NEW YORK (Reuters) - Miron Berenshteyn lost his job at Lehman Brothers Holdings Inc days before its bankruptcy. Now, the software developer is suing the financial firm for lost wages in what is becoming a more common route for laid-off workers in the sputtering economy.
With the U.S. jobless rate at a 14-1/2-year high, more workers being shown the door are expected to explore court action against their former employers, according to lawyers on both sides of labor disputes.
Among the expected complaints will be arguments from dismissed workers that they are owed wages and benefits, or complaints they did not get adequate warning their jobs were about to disappear, lawyers say.
But attorneys say the anticipated increase in lawsuits is not likely be a tidal wave, in part because the fragile economic conditions will discourage both laid-off employees and employers from getting into lengthy and costly court fights. There will likely be more litigation, but many potential plaintiffs may seek to resolve grievances out of court.
“We will see an uptick” in lawsuits, said Daniel Schwartz, an attorney at law firm Pullman & Comley LLC in Hartford, Connecticut, who defends companies in employment cases. “People, when they don’t have a lot of options, tend to look to the courts for a remedy.”
The monthly jobs report on Friday showed a weakening U.S. jobs market, with the jobless rate rising to 6.5 percent in October, the highest since March 1994. Employers cut 240,000 job from payrolls, bringing the total to 1.2 million jobs lost this year.

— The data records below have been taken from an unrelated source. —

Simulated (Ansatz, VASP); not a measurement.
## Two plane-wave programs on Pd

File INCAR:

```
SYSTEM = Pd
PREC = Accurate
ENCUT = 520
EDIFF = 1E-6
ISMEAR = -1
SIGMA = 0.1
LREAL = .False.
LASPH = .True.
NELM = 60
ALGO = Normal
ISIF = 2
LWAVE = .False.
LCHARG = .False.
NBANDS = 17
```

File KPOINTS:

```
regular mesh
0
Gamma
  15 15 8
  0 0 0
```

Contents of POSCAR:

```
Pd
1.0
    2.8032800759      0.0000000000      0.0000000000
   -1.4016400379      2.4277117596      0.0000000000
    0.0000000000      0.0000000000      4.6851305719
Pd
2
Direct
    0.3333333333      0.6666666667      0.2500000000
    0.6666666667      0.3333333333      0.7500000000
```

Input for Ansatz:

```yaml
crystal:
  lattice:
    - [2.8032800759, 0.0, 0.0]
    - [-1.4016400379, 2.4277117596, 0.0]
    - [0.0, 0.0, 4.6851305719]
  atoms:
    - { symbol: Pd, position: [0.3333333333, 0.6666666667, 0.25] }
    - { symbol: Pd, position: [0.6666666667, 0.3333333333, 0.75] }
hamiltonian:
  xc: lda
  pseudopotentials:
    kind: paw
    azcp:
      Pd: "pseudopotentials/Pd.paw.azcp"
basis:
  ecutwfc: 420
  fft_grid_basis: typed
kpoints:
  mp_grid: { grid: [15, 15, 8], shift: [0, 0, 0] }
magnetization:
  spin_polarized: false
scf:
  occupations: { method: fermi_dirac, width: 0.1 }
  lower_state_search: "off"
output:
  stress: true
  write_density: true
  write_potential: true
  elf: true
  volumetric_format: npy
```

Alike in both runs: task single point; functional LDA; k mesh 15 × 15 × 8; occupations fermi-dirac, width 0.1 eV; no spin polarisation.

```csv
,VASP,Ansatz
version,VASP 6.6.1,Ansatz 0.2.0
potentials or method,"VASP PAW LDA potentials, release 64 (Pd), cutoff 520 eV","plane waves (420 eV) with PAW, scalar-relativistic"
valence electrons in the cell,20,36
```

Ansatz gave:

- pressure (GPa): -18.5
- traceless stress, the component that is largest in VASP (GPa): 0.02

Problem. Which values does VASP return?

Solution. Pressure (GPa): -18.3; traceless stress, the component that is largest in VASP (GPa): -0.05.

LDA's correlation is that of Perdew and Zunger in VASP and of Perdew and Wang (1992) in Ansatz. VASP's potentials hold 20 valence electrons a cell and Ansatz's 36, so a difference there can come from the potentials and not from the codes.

With that backdrop, workers in industries such as banking, retail and manufacturing are out of work, and many are consulting lawyers if they think they were let go unjustly or were possibly denied pay and benefits, attorneys said.
CLAIMS AGAINST LEHMAN
At Lehman, ex-employee Berenshteyn was laid off on September 9 from his job at the financial firm in Jersey City, New Jersey -- less than a week before it filed the biggest U.S. bankruptcy, according to a copy of his lawsuit.
The case, filed in federal bankruptcy court in New York, seeks class-action status on behalf of about 1,000 other employees. It contends that Lehman improperly stopped Berenshteyn’s severance pay in violation of federal employment law after the firm filed for bankruptcy protection.
His lawyer, Jack Raisner, a partner at law firm Outten & Golden LLP in New York, said he received hundreds of calls from others who worked at Lehman who say they, too, are owed lost wages and benefits. Berenshteyn was not available for further comment on the case.
Even law firms are not immune from lawsuits. After mass layoffs at now disbanded law practice Heller Ehrman LLP in San Francisco, three dismissed employees brought a lawsuit seeking money they say they are entitled to. The law firm dissolved last month amid the rough economic conditions.
OVERTIME, DISCRIMINATION CASES
Companies can expect other types of claims from dismissed workers, legal experts said. One area is likely to be disputes brought by employees who say they were not adequately compensated for overtime they worked.
Discrimination claims may also be pursued by some workers, although these cases can be particularly tough to win.
In one recent case, Dell Inc was sued by a group of female former top executives who say they were singled out during recent layoffs. They are seeking $500 million in damages in a class-action lawsuit. The computer maker has said it believes the claims are without merit.
A lawyer for the former Dell employees said that when workers lose their jobs they may be more willing to bring a discrimination case because they no longer fear perceived reprisals from speaking out.
“They suddenly find themselves in the situation where they have nothing to lose,” said David Sanford, a partner at law firm Sanford Wittels & Heisler LLP, which specializes in filing employment discrimination cases.
Schwartz, of Pullman & Comley, said many companies have worked to better shield themselves from discrimination claims by conducting workforce analyses ahead of layoffs to ensure no particular minority group is disproportionately affected by job terminations.
More companies also are using severance agreements, which typically require terminated employees to sign a release agreeing not to sue in exchange for receiving departure benefits, as a way to avoid potential lawsuits, said Howard Lavin, a partner at law firm Stroock & Stroock & Lavan LLP in New York who represents employers in labor matters.
Advising workers and employers is keeping employment lawyers occupied at a time when other attorneys, such as those in real estate or mergers law, have seen business decline.
“When companies are in distress and they are laying people off, that means that employment lawyers are busier,” Lavin added.